User:Stockwellnow
Hello Wikipedians
Consider this an open letter about how many well-meaning individuals following Wikipedia's current rules and practices take good content and trash it. I am a new editor and documenting my experience trying to improve Wikipedia on a single subject of 'open source labs'. I looked it up on Wikipedia and it sent me to OSU Open Source Lab. I knew there were other labs at other universities so I wrote an OSL disamb page, which I copied the code for below. In my opinion I did a good job - and was trying to show the breadth of the subject and hit most of the major labs at universities and list some of the company ones. Now my work has been eviscerated - by the following things happening:
- all the examples I gave that there were not pages created for were deleted
- all external links were deleted, thereby rendering the page useless as a core resource for the concept
- Boston Open Source Science Laboratory has been proposed for deletion as an ad and as not notable
- Open Source laboratory information management systems is slated for deletion because of significance
- BYU Open Source Lab is tagged as not noteable
- Stanford Open Source Lab has been tagged as not noteable
- Open Source Research Lab has also been tagged the same
- User:Stockwellnow/UniParthenope Open Source Lab was moved to my user space
- and so has the Open Source Lab book User:Stockwellnow/Open-Source Lab (book)

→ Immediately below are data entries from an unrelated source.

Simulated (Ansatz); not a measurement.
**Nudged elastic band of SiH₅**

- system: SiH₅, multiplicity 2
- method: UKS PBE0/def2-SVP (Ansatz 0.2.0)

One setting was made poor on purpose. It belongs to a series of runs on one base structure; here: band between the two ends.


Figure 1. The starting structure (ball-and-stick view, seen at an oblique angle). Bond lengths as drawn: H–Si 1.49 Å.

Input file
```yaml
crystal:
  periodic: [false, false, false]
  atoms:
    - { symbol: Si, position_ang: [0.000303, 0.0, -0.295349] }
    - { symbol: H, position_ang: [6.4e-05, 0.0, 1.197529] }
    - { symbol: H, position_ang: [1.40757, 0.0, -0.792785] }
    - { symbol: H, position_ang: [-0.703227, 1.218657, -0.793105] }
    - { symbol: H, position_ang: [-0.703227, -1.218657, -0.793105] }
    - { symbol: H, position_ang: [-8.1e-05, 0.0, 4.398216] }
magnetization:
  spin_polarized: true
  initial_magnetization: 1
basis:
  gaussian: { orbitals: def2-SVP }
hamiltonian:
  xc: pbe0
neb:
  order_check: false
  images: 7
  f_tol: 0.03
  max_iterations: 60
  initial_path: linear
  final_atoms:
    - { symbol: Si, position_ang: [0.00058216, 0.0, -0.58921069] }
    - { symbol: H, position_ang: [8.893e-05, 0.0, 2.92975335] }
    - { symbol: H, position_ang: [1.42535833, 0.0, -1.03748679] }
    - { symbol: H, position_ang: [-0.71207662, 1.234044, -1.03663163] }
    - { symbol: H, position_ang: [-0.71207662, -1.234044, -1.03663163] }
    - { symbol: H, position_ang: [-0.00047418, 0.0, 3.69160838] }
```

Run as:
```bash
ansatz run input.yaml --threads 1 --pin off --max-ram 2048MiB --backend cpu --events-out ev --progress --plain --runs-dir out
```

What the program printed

I do appreciate the last two - in that at least it preserves the work - and I can work on it and make it better.
For the most part the existing editors did not make the pages better or correct the things they found wrong (e.g. add external references etc). The pages were simply tagged, deleted or moved.
However, worst of all:
- OSU Open Source Lab, which is the original page - which I didn't do anything to other than move it to its own personal page (actually someone else did that) - now has a lack of notability tag at the top!!!!
Take away conclusions for new editors
[edit]I have no reason to believe my experience is somehow unique. Thus, the take away lesson for me is: Don't waste time creating new pages in Wikipedia unless you are willing to invest hours making them super-complete AND willing to follow and defend them for days from attacks from the entrenched editors. It should be clear this will turn off all but the most dedicated editors or those being paid to edit for a specific subject (e.g. a company).
In my opinion this is a dangerous lesson to be teaching new editors - as most will simply say forget it and never edit again - or start a flame war and then never edit again. In this particular topic- things are only marginally better than before I began editing -instead of a lot better- and I think if all the deletes are actually put into effect including killing the OSU page - Wikipedia will be clearly worse. I have read that Wikipedia is shrinking -- e.g. getting worse -- and I think this is why. I realize I am a newbie, greeny, whatever and my opinion counts for basically nothing - but I think many of you have good intentions and want to see Wikipedia become a repository for all human knowledge. With policies as they are set now that is never going to happen.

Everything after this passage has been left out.